After the catastrophe. The return to a normal life hardly seems possible for the Jews  of Europe who were able to escape the Shoah. Although they had been victims of a specific persecution, their lot constitutes only one problem among many on the scale of a continent to be rebuilt. They all want to find their relatives and close friends, to return to their homes or find a safe haven, to imagine a future again. Who is to help them? which justice ? How to preserve the vestiges of a vanished world and gather the evidence of the crime.
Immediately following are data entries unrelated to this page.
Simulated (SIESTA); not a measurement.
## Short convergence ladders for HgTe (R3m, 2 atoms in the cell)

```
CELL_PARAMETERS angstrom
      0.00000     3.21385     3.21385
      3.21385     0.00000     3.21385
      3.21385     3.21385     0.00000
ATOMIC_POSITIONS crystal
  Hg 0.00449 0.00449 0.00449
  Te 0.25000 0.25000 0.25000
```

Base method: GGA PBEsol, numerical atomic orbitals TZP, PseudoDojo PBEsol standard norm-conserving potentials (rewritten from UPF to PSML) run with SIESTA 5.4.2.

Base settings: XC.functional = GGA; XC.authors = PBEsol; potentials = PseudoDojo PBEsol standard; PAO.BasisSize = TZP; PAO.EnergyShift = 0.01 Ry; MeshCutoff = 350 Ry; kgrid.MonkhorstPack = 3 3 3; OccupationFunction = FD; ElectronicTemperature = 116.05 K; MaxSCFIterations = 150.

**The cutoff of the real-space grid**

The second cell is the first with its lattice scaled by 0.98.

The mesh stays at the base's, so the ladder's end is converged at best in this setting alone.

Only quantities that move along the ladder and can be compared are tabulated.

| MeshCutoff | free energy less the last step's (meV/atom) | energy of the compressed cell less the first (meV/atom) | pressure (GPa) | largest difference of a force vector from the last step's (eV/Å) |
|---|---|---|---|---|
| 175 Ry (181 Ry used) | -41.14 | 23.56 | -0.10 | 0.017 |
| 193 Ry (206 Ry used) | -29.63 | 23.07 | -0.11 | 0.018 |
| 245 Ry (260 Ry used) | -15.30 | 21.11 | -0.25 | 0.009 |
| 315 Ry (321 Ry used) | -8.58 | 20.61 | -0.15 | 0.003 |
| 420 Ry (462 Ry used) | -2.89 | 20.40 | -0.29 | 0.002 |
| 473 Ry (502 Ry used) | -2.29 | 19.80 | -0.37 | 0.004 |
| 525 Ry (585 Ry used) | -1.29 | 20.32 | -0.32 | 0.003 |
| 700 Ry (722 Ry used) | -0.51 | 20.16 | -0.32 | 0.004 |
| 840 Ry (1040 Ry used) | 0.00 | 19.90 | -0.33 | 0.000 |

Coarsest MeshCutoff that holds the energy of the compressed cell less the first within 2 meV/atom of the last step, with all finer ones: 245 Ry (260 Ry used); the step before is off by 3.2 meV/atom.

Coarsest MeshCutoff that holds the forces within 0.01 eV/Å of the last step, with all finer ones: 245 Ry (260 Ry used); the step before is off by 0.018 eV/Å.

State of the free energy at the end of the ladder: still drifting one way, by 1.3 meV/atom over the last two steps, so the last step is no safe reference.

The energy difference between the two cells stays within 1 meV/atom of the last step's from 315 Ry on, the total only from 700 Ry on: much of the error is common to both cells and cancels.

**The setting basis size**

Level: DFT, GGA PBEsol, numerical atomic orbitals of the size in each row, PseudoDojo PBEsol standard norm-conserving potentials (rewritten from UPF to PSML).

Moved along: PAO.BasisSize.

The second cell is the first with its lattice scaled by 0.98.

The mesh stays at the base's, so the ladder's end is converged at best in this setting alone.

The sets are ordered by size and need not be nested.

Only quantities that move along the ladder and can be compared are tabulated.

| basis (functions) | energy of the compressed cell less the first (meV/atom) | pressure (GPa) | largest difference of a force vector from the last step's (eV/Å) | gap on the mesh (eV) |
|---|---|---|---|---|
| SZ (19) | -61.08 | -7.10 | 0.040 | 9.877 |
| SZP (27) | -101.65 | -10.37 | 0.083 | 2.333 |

Of Post-Shoah, in general we recall the terrible images of the opening of the camps. Yet, the period between the end of July 1944, the date of the liberation of the first camp by the Soviets, and autumn 1947 on the eve of Israel’s independence, constitutes a historical sequence in itself. Uncertainty is everywhere, particularly in the three countries featured in this exhibition. In Poland, more than half the returning refugees from the USSR and the few survivors leave, in large numbers, the country that to them is still hostile. In occupied Germany, the Jewish refugees fleeing eastern Europe find themselves mostly in camps opened to receive the millions of “displaced persons”, waiting for a place to call home or the chance to emigrate.

In France,  if most  Jews are out of danger by September 1944 when most of the territory is liberated, the road towards a new life is often long and difficult. Moreover, a short time later, the country has to face up to the arrival of two other very vulnerable Jewish populations: the few survivors from the camps and the many refugees from eastern and central Europe.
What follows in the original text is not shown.